And then there were four.
Four members remain in the Pacific-12 Conference, that is, after the departures last Friday of the Universities of Oregon and Washington to the Big Ten Conference and Arizona State University and the Universities of Arizona and Utah to the Big 12 Conference. With those universities bailing, only Oregon State and Stanford Universities; the University of California, Berkeley; and Washington State University remain in what has for many decades been one of the country’s most successful sports leagues.
Four also might be the number of major sports conferences still standing when the latest round of realignment settles. For roughly a decade, big-time college sports has been dominated by the so-called Power Five leagues (the Atlantic Coast Conference, the Big Ten, Big 12, Pacific-12 and Southeastern Conferences). While the Pac-12 might still survive by raiding the members of other conferences below that tier, its continuation as a member of the ruling elite in college sports seems in doubt.

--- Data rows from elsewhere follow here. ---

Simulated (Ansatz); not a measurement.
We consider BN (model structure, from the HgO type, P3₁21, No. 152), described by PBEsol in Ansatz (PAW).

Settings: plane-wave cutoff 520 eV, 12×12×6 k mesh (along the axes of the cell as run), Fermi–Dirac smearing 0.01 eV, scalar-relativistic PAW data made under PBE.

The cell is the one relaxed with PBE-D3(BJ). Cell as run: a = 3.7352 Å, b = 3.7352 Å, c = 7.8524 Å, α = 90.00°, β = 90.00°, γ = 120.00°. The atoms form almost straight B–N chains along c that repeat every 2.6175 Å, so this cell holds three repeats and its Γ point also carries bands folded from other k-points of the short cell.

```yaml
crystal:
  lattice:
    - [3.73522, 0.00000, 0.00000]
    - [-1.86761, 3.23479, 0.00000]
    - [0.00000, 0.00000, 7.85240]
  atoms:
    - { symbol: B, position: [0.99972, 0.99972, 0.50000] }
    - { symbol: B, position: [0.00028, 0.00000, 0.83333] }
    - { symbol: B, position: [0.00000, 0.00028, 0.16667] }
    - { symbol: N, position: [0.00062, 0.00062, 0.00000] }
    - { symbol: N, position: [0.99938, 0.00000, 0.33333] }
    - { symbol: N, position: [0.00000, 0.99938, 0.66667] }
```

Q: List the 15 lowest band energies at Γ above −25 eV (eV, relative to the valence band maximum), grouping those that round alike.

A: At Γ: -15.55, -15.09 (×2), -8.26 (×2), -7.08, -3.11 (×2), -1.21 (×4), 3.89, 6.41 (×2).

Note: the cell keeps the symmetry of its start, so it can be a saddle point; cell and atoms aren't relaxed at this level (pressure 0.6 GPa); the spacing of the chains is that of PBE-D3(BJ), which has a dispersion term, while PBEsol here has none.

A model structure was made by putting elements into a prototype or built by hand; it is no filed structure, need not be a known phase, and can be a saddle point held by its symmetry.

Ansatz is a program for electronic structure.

Conference realignment is not a new phenomenon: for most of the last decade, the five major football-playing conferences have been scheming to expand (or defend) their memberships to increase (or maintain) their attractiveness to television networks.
The wheeling and dealing has occasionally appeared on the verge of spinning out of control, with university presidents trading charges of backstabbing and the entire process being derided as an unadulterated money grab, leaving long-standing regional and other affiliations in the dust. One could peg the start of the merry-go-round at multiple points, but it began in earnest in 2012, when the University of Maryland at College Park left the Atlantic Coast for the Big Ten, abandoning decades of rivalries and alliances for millions in new television revenue.
The churn has intensified in the last year, particularly with last summer’s decision by the University of Southern California and the University of California, Los Angeles, to forgo the Pacific-12 for the Big Ten, infuriating the University of California system’s Board of Regents in part because it left one of system’s other campuses, Berkeley, behind. Those moves are scheduled to take effect next year.
The Pac-12 responded to the decisions by its two core Los Angeles–based members by trying to find a way to put together a media rights package that would satisfy its (then) 10 remaining members, but amid those discussions, the University of Colorado at Boulder announced in July that it would leave to return to the Big 12 Conference (which it had abandoned a decade earlier for the Pac-12).
The league’s commissioner, George Kliavkoff, reportedly presented a deal to the nine remaining members on Aug. 1 that left their leaders dissatisfied with the per-school revenue generated by the plan, which leaned heavily on streaming on Apple TV+.
According to reporting from ESPN, The Athletic and Sports Illustrated, among others, officials of the Pac-12 believed up until Thursday night that they had done enough to keep the league’s members together.
But Friday, Washington and Oregon announced that they were leaving for the Big Ten, and Arizona, Arizona State and Utah bolted for the Big 12.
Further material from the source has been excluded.